According to the present invention, the position sensor is determined abnormal when the output of the first sensor and the output of the second sensor become substantially the same within a predetermined time period after the variation in the output of the first sensor becomes equal to or greater than a first threshold value and the variation in the output of the second sensor becomes equal to or greater than a second threshold value. This makes it possible to detect a short circuit between the output terminals of the first and second sensors, because the outputs of the first and second sensors abruptly change and then become substantially the same at the occurrence of the short circuit.

According to the present invention, a current flowing from a power source to the position sensor is detected, and the position sensor is determined abnormal when the current is equal to or greater than a predetermined threshold value. This makes it possible to detect a short circuit between the output terminals of the first and second sensors, because an excess current flows through the position sensor at the occurrence of the short circuit.

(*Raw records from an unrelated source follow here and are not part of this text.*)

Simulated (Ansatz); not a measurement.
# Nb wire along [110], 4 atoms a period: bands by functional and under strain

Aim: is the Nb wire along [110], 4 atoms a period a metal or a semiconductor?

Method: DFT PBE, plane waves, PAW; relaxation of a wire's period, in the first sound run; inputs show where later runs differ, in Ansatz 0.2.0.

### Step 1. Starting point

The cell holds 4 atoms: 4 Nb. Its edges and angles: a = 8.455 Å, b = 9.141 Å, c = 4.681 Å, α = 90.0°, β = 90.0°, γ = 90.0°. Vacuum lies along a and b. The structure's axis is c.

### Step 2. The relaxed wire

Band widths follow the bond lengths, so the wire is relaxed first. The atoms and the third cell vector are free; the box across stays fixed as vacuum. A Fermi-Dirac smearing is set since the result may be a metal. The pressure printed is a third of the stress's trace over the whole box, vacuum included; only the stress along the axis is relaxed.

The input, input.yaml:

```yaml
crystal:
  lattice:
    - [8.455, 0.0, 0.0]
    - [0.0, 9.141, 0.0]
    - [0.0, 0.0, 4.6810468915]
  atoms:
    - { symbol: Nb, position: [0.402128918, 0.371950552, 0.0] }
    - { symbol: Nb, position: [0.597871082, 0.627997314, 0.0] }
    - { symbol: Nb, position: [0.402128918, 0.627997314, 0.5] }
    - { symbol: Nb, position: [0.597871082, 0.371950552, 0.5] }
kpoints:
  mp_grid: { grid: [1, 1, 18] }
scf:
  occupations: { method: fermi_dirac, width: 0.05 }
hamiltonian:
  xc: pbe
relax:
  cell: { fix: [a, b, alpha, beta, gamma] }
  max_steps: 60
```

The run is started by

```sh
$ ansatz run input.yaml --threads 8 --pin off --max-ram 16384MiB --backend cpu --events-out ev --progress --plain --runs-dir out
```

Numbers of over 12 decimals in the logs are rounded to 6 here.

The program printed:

According to the present invention, a voltage is supplied from the constant voltage source to the position sensor via the resistor, and the position sensor is determined abnormal when the voltage at a point downstream of the resistor is not equal to a predetermined value. This makes it possible to detect a short circuit between the output terminals of the first and second sensors, because the voltage at a point downstream of the resistor varies, deviating from the predetermined value, at the occurrence of the short circuit.

According to the present invention, the resistance between the output terminal of the first sensor and the output terminal of the second sensor is detected, and the position sensor is Determined abnormal when the resistance is equal to or less than a predetermined value. This makes it possible to detect a short circuit between the output terminals of the first and second sensors, because the resistance between the output terminals of the first and second sensors becomes small at the occurrence of a short circuit.

Thus, the invention described herein makes possible the advantage of providing a throttle valve control device which can properly detect a short circuit between output terminals of a double-system sensor.

These and other advantages of the present invention will become apparent to those skilled in the art upon reading and understanding the following detailed description with reference to the accompanying figures.

BRIEF DESCRIPTION OF THE DRAWINGS

FIG. 1 is a structural view of a throttle valve control device according to the present invention.

FIG. 2 is a structural view of an accelerator position sensor of the throttle valve control device of FIG. 1.

FIG. 3 is a graph showing the characteristics of output voltages of a main sensor and a sub-sensor of the accelerator position sensor of FIG. 2.

FIG. 4 is a structural view of an ECU of the throttle valve control device of FIG. 1.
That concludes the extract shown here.